What do you want to do when you grow up?
— I want to be famous.
Okay, but what will you be famous for?
— I dunno. Does it matter, really? I just want to be admired … and to live forever.
Sounds silly, doesn’t it?!! Actually, the “fame bug” has bitten many of us. Some of us are impatient to “make it” in terms of being recognised or becoming “household names”, making 100% of our salaries from our art, music or writing, formidable wealth, coveted awards and prizes, accomplishments such as dozens of published books, digital music recordings, art exhibitions at famous galleries and museums, etc. — while we are still alive (and hopefully before we are forty-something); and others smugly console ourselves with thinking that we are “just ahead of our time”, and wait for the world to catch up to us (after all, being recognised as once “misunderstood and unappreciated geniuses” in the annals of history is no mere door prize).
But what are the effects of the desire to become famous on artists, and their work? On the way we see the world? Upon our personalities, our tolerances of humanity? And is anyone ever really “ahead of his/her time”? Does fame in our own lifetimes make us more exciting artists, or can it lead to laziness and loss of focus?
Jean Cocteau: “The reward of art is not fame or success but intoxication: that is why so many bad artists are unable to give it up.”
That quote is priceless. Is it not passionate intoxication with the art itself that spurs us on to new ways of thinking and expressing ourselves, and often in adversity, non-acceptance, poverty? And is it not more satisfying to create a new genre or style, than to compete with others in already prescribed ways of artistic expression and form? Perhaps, for some of us … but certainly not for all. Poverty, non-acceptance and adversity are not “romantic”, and they sometimes get in the way of our creative drive and intuition. That is a lonely route to travel; and although we may sincerely believe that we have genius “ahead of our time” we can never be certain that we will – in fact – be judged positively decades or centuries after death.
Therefore, I ignore the romanticism of the misunderstood and starving artist/poet, as well as contemporary trends in art and the “fame bug”. I prefer to listen to my critics, test out their wishes for my art and literature in private, throw out what I cannot use … and continue to explore. More than one “conservative/old school” critic has been advised to instead go write his/her own book or paint his/her own painting in just the way that they wish I would have done.
I have no “niche”, and I do not wish to be pigeon-holed or recognised as “this, that or the other” artistically (at least not before the history books have to struggle with categorising me — long after my death). I may expound philosophical rants from time to time, but just as my art and literature are not always necessarily direct reflections of my opinions, experiences or politics, they are a part of me on some level — if none other than individual consciousness vs. collective consciousness, and are thus subject to change, expand, decrease, deceive, provoke and even to bore with banality.
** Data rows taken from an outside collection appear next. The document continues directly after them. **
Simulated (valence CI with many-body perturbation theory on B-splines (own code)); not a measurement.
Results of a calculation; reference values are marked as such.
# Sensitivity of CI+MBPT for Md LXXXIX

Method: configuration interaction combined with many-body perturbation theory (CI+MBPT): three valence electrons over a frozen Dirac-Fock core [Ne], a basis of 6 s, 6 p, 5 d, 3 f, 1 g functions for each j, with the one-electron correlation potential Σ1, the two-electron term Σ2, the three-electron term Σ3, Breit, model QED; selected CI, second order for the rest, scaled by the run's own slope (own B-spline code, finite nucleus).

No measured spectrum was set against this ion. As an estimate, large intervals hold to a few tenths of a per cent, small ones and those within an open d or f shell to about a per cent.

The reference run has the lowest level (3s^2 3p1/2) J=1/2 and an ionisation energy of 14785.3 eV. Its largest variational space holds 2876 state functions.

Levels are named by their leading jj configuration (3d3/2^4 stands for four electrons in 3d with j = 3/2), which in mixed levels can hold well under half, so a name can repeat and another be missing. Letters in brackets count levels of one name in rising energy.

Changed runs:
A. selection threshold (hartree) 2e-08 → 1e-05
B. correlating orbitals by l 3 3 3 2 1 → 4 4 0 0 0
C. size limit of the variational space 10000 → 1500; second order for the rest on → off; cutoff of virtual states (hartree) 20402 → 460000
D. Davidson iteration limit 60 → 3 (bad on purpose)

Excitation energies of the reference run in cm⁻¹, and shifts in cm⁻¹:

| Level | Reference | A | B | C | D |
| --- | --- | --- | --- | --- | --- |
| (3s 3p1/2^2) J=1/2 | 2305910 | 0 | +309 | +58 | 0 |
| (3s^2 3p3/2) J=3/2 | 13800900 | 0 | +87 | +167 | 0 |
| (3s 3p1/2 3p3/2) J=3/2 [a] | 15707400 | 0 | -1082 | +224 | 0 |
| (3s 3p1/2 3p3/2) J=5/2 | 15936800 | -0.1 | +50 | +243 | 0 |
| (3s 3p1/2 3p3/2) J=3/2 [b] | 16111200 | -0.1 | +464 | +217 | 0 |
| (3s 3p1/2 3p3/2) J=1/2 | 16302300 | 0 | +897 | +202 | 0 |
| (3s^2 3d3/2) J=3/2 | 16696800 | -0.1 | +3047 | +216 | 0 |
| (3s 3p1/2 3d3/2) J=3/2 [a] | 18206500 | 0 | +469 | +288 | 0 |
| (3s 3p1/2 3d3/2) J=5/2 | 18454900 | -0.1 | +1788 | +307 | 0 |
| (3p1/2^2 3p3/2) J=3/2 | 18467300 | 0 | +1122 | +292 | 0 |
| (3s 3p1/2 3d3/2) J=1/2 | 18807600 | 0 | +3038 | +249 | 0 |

It is that freedom that I insist upon (albeit it oftentimes exists solely in my own mind) that awards me the possibility to think and create outside of the box, to be creative in sometimes different ways, to embrace the countless possibilities in Life and in Art, to take chances, to fall on my face artistically and learn better solutions and techniques in my next oeuvre, and to never give up on being creative — no matter how unknown or unsuccessful I may be in the eyes of fame-seekers and celebrity-idols, or persons who wish to impose their own visions of reality and the world upon my art.
Many years ago, an art customer of mine who had purchased several large paintings suddenly asked me when I thought I would become “famous”, so that the value of the investments would appreciate. I smiled and replied: “Perhaps in some years, perhaps never. In the meantime, it is best to buy art that you love and which enriches your surroundings and life.”
In 2006, the New York Times ran an excellent article entitled “The Fame Motive”
It provides much insight into the questions I am addressing.
Decades ago, I was at an afternoon concert at Carnegie Hall, which included a new piece by the then “newly eminent” composer Witold Lutoslawski on the program. There were many senior citizens in the audience (many were then the age that I am now). Shortly after the piece began almost one-third of the audience rose up and left the concert hall in protest. The music was just too much for them — too contemporary. It was – perhaps – ahead of its time. Or was it just out of sync with THEIR time?
Will I manage to keep up with new art in time? Or should I just make my own time?